The Damned Busters
by Matthew Hughes
This is a quirky book that was a fun read. Like many books these days it is first in a trilogy. I'm not quite sure that everything couldn't have been wrapped up in one book. The reader will however be curious as to what happens next. I am reading the second book now and hope that the series doesn't go the way of The Matrix trilogy. Matthew Hughes is a British-Canadian writer. Though this story takes place in an unnamed and presumably American Midwestern city it still has the kind of sardonic dry humor that I often find more common among British writers. I liked that. It's a little long and occasionally repetitive in one or two spots but hey no one is perfect.
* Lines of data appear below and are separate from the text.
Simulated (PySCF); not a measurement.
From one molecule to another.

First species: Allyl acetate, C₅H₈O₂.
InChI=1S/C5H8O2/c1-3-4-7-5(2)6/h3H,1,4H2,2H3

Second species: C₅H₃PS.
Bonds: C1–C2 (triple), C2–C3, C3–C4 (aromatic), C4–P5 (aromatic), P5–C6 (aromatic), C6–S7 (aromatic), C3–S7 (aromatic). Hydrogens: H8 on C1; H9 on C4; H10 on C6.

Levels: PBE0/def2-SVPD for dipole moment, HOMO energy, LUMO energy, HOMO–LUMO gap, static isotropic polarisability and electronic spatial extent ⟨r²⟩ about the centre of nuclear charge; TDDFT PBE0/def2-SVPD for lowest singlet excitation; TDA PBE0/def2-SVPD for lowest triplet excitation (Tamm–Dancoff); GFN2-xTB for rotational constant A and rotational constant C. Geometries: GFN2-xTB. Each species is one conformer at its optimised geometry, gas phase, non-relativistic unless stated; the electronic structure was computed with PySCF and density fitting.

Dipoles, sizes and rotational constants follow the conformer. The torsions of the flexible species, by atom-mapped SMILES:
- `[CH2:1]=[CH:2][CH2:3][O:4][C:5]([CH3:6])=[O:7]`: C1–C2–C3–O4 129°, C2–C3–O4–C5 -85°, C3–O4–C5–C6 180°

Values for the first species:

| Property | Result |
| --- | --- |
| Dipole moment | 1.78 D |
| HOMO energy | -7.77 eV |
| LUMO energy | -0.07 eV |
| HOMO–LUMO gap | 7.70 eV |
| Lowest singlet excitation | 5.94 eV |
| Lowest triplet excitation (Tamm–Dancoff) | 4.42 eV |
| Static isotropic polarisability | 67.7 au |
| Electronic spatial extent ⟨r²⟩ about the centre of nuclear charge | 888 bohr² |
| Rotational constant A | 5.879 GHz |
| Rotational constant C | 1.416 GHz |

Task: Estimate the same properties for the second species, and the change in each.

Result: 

Chesney Arnstruther is a low level actuary. Even among actuaries, who generally aren't the life of anyone's party, he is introverted, shy, socially inept and somewhat easy to push around. This last is the result of being brought up by his strict, religious, domineering mother Letitia Arnstruther. Letitia spends her free time writing letters promising hellfire, brimstone and damnation to anyone who offends her and especially anyone who is listed as a bad person by the TV preacher Rev. Billy Lee Hardacre. The self-righteous and almost frigid Letitia has an unadmitted crush on the Reverend. Chesney is also most likely a high functioning autistic. His world is dominated by numbers, statistics, doing what's right, and comic books. He calls those things his "pools of light" or areas in which he has a frightening amount of knowledge and can speak with total authority. Most other things he's either not interested in, unaware of, or fearful of getting involved in. The last category includes women. Chesney likes women and will often arrange his Sunday lunches in the park to watch women jogging or exercising. He has NO idea how to talk to women.
While Chesney is arranging a poker game at his house for his so-called friends (who only play with him because he's a horrible poker player) he accidentally hits his thumb with a hammer and bleeds over the five sided table. He swears but not with any recognizable profanities as growing up with a mother who washed his mouth out with soap for cursing cured him of that. Chesney lets off a stream of gibberish while his blood drips on the table.
It turns out that stream of gibberish just happens to be an incantation to summon a demon from Hell. And by bleeding over the pentacle, Chesney has done just that. The demon asks Chesney what he wants. Chesney refuses to ask for anything as this was all a mistake. Annoyed, the demon states there are rules governing such things. Chesney refuses to budge as actuarially speaking, selling your eternal soul for brief pleasures on earth is a very bad idea. He's adamant even as the demon and its supervisors tempt Chesney. Hell is now unionized. Chesney's summoning of the demon meant that it couldn't meet its daily quota of tortured souls and with no new contract to bring back, demonic management refused to lower the quota. So Hell goes on strike. This turns out to be a mixed bag for Earth as violence and crime drop but so does productive economic activity. Without Hell's tempters urging Pride, Greed, Envy and other of the Seven Deadly Sins Wall Street plummets.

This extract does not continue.